After visiting the temple, Guru Nanak sat near a banyan tree just opposite the temple, where now stands Mangu Math. Guru Nanak, while delivering his sermon, raised his palm vertically and the king saw the image of Lord Jagan Nath on the palm (the flags of Mangu Math and Bauli Math still bear the insignia of a white palm on their red flags). Guru Nanak was given a royal send off when after a stay for 24 days, he left Puri along with the sanyasis. The king of Puri and other persons accompanied him (Guru Nanak) to Chandi Nala (a place at a distance of about 23 Miles from Puri) on Jagannath road and bade him an impressive farewell.
Sri Chaitanya Bhagwata
It is an Oriya manuscript written by Sri Ishwar Das. It was donated by Prachi Samiti, Cuttack to Utkal University, Bhubaneshwar. The manuscript was edited by Rai Bahadur Arthabaltaba Mohanty and published by the University in 1953. The author does not provide any date of his work. However, Prabhat Kumar Mukhopadhaya deems it as a work of sixteenth century, whereas Bimanbehari Majumdar is of the opinion that the work is of eighteenth century.

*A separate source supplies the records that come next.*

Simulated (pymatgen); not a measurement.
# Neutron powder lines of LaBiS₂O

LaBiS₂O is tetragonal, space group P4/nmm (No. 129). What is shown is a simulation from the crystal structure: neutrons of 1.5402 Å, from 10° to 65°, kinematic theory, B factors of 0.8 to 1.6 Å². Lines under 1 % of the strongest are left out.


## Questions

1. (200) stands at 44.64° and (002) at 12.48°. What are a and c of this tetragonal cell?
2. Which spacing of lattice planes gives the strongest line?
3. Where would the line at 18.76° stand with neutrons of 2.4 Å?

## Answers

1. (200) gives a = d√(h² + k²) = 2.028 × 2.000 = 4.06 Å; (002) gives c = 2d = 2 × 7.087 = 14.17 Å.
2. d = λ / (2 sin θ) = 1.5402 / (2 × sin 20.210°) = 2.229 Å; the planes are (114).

Sri Chaitanya Bhagwata is a detailed biographical account of Sri Chaitanya (1485-1533 A.D.) but no incident of his life is dated; The book contains as many as five references to Guru Nanak on pages 268, 279-80, 382-83, 405-9 and 429."
Guru Nanak's meeting with Sri Chaitanya Mahaprabu
There is an excellent narration of Lord Caitanya's meeting with Guru Nanak at Puri Jagannatha, delivered by H.H. Srila Bhakti Sravan Tirtha Goswami of Gaudiya Matha. He writes:
"A contemporary of Mahaprabhu, Guru Nanak was older to Mahaprabhu by 16 years. He departed five years after the disappearance of Chaitanya Mahaprabhu. Nanak sought a religious path that avoided the formal structures of both Islam and Hinduism. However, in the Guru Granth Sahib, there are frequent references to Har Krishen, Gobind, Gopal and Ram.
Thus most of the names for God in Gurbani come directly from Vaishnava bhakti school. Clearly, Nanak dev ji believed in a God that was both formless and full of form. Nirgun as well as Sagun. One does not negate the other. Both coexist at the same time, resonating with Sri Chaitanya’s philosophy of ‘Achintya Bhed Abhed’ (inconceivable unity in duality).
In 1506 Nanak visited seven regions across India. He lived for 71 years and within his life time he is believed to have spent 25 years travelling all over the country from Himalaya to Cape Comorin.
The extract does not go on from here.